Tito Mboweni

JOHANNESBURG - Finance Minister Tito Mboweni cut the forecast for growth in the South African economy by 1% and said the expected growth was 0.5% instead of 1.5%.

Mboweni was delivering his Medium Term Budget Policy Statement in Parliament on Wednesday. 

Mboweni said in his speech: "In the first quarter of this year, the South African economy contracted by a revised 3.1 per cent on a seasonally adjusted and annualised basis. As the energy constraint lifted, growth rebounded to 3.1 per cent in the second quarter. These two quarters cancelled each other out, and this year growth has been flat. There are some signs that investment spending is strengthening."

Mboweni stated that in the second quarter, growth in gross fixed capital formation rebounded to 6.1 per cent. Mining grew by 14.4 per cent. In real terms, credit growth has been positive since late 2018. 

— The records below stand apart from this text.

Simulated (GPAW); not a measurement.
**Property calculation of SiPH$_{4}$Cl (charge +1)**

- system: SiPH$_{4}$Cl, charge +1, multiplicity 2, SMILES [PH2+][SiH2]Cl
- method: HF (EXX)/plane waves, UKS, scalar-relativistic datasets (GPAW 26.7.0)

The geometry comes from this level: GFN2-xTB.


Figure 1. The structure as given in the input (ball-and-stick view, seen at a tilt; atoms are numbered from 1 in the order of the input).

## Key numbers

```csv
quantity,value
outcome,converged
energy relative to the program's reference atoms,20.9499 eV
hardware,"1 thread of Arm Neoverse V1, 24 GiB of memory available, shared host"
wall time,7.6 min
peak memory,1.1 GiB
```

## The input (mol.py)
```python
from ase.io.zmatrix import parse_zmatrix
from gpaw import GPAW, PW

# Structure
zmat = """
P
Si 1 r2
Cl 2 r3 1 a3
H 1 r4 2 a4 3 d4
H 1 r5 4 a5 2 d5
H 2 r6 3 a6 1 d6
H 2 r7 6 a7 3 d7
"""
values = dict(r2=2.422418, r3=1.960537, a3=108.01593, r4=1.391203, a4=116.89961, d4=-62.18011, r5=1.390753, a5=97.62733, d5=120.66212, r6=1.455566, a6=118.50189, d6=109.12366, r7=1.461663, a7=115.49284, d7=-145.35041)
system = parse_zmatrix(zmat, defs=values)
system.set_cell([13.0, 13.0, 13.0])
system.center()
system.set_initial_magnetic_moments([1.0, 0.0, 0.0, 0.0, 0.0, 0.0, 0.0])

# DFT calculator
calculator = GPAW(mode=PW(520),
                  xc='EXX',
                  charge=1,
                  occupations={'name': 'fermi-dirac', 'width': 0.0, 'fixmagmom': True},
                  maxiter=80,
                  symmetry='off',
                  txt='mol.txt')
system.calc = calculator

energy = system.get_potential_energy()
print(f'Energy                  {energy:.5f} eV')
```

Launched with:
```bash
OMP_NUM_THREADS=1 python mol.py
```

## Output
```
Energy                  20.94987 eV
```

Private sector credit extension rose 6.2 per cent in September. Home loans grew 5 percent year‐on‐year, the fastest rate in some time. But corporate credit extension has softened. 

The finance minister cut the forecast for growth by 1%, saying that although it was expected that the economy would grow by 1.5%, government is now expecting the economy to grow by just 0.5%. 

"In September, headline consumer price inflation was 4.1 per cent. Lower inflation is good for everyone, particularly for the poor and the working class.   In short, it is a mixed picture with some positive signs.   It is our job to chart a course that is strategic, sober, careful and inclusive. The economy is now forecast to grow at 0.5 per cent in 2019 compared to the 1.5 per cent expected in February. Growth is projected to slowly rise to 1.7 per cent in 2022, supported by household consumption and private‐sector investment," Mboweni said. 

On the continent as a whole, Mboweni said, "The African continent has a young, growing, entrepreneurial population. Sub‐Saharan Africa is expected to grow by 3.6 per cent next year, the second‐fastest growing region after Asia excluding Japan."

"In Ghana, after extremely difficult structural reforms, growth is expected to be 7.5 per cent this year and 5.6 per cent next year. Ethiopia will grow by over 7 per cent. They clearly have new shoes. Why don’t we?"